2010 VW GTI: OK, Try This One: The 2012 VW Golf R
August 23, 2011
(Photo courtesy of Volkswagen of America, Inc.)
Our departed 2010 Volkswagen GTI caused some derisive opinions in the office. It was like red states versus blue states or cat people versus dog people, but in this case it was editors who loved our GTI (i.e., Riswick) and those who, if not hated, at least disliked it with a fair amount of passion (i.e., Jacquot).
But soon there could be a solution to make both camps happy -- the 2012 Volkswagen Golf R. A meaner, more powerful version of the GTI, this R32 successor could be the car that turns the GTI haters' frowns upside down. But it could also still be refined enough to keep the GTI lovers in their "Das Auto" T-shirts.
So how does it shape up? I got to drive the 2012 Golf R in Herndon, Virginia (near Volkswagen's headquarters) today to find out.
First, some background that's more up-to-date than our first drive. The Golf R gets the same variant of 2.0-liter turbocharged four-cylinder that's used in the 265-horsepower Audi TTS. In Golf R spec, it produces 256 hp and 243 pound-feet of torque. According to VW, the detuning is to ensure durability as the Golf R's front fascia doesn't have as much air flow cooling potential as the TTS'. But as a nod to the car's enthusiast audience, a six-speed manual is the only transmission offered.
The 2012 VW Golf R continues the R32's distinction of standard four-wheel drive. Power is routed to all four wheels through an updated Haldex four-wheel drive system. Unlike a WRX STI, for instance, the Golf R's system is front-wheel drive until additional traction is needed. But compared to the R32, the new system is much quicker and predictive when vectoring torque -- up to 100 percent of it -- to the rear.
The suspension tuning is firmer than the GTI's, with a 0.6-inch drop in ride height below the GTI's already lowered height. European models actually get an adaptive suspension damper option, but it wont be available for the U.S. Even so, the U.S. car isn't defanged -- tuning for the R's suspension is pretty much the same as if you were to set the Euro adaptive suspension to the most aggressive "Sport." The R's steering is still electric assist and has the same ratio, but effort has been retuned to be sportier.
(Euro-spec Golf R. Photo courtesy of Volkswagen of America, Inc.)
As with the GTI, both two-door and four-door Rs will be sold. Specific changes for the R include unique front and rear fascias, unique 18-inch wheels, dual center-exit exhaust, sport seats and special interior trim details.

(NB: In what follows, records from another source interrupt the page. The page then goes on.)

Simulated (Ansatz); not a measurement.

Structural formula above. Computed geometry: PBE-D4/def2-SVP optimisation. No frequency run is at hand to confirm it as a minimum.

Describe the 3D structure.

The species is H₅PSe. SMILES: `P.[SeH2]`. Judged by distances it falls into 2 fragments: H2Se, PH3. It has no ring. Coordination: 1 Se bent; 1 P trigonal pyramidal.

I only got to spend about 30 minutes with a Euro-spec two-door R, but even in that short amount of time the changes over the GTI were readily apparent. Slip inside and you'll find the front seats have thicker side bolsters, particularly the lower bolsters for the seat cushion. Personally, I would have liked to see even thicker bolsters for the seatback. It was tricky to determine how the official U.S. car will be compared to the Euro version in terms of minor interior trim details, but it seems safe to say it'll be pretty much like the GTI but with a few variations. Leather is standard (no plaid cloth, sorry), and the smattering of "R" logos is a nice touch.
The manual shifter feels pretty much just like the GTI's, with somewhat long throws but a nice, precise action. The biggest differences, however, come down to power and handling. The Golf R is noticeably quicker than the GTI and gives you a nice shove in the back when you wood the throttle in a low gear. Torque is abundant, lag is minimal and redline is set at 6,500 rpm. The engine/exhaust note is gruffer, though to be honest I think I preferred the more refined sound of our GTI.
I only had one chance to see what the four-wheel-drive system could do -- from a rolling stop, I turned left mashed the throttle. There wasn't any drama or torque steer -- the Golf R just gripped and ripped. It'll be interesting to see how it does in terms of acceleration runs once we get one to test. For what it's worth, VW says it'll hit 60 mph in less than 6 seconds.
The R's suspension is certainly firmer, with less body roll than the GTI. It's a more willing partner for driving aggressively, with sharper responses and meatier (though it's still not particularly communicative) steering. The stability control system has also been dialed back for the R to be less intrusive. However, it's still not fully defeatable. Also, the R will come with all-season tires standard, with no option for summer tires.
The last two bits will probably disappoint hard-core enthusiasts. After all, the car has an "R" in its name, right? But it wasn't Volkswagen's intent to build an Evo. The traditional GTI traits of a stellar interior and an agreeable ride quality are still intact. Basically, what you have here is a GTI that is quicker, more athletic and cooler-looking but still the adult in the hot-hatch segment. And I suspect for just about everybody, that's something that they can be happily non-partisan about.
No official pricing has been announced, but the Golf R is set to go on sale in early 2012. Look for a full test in the coming months.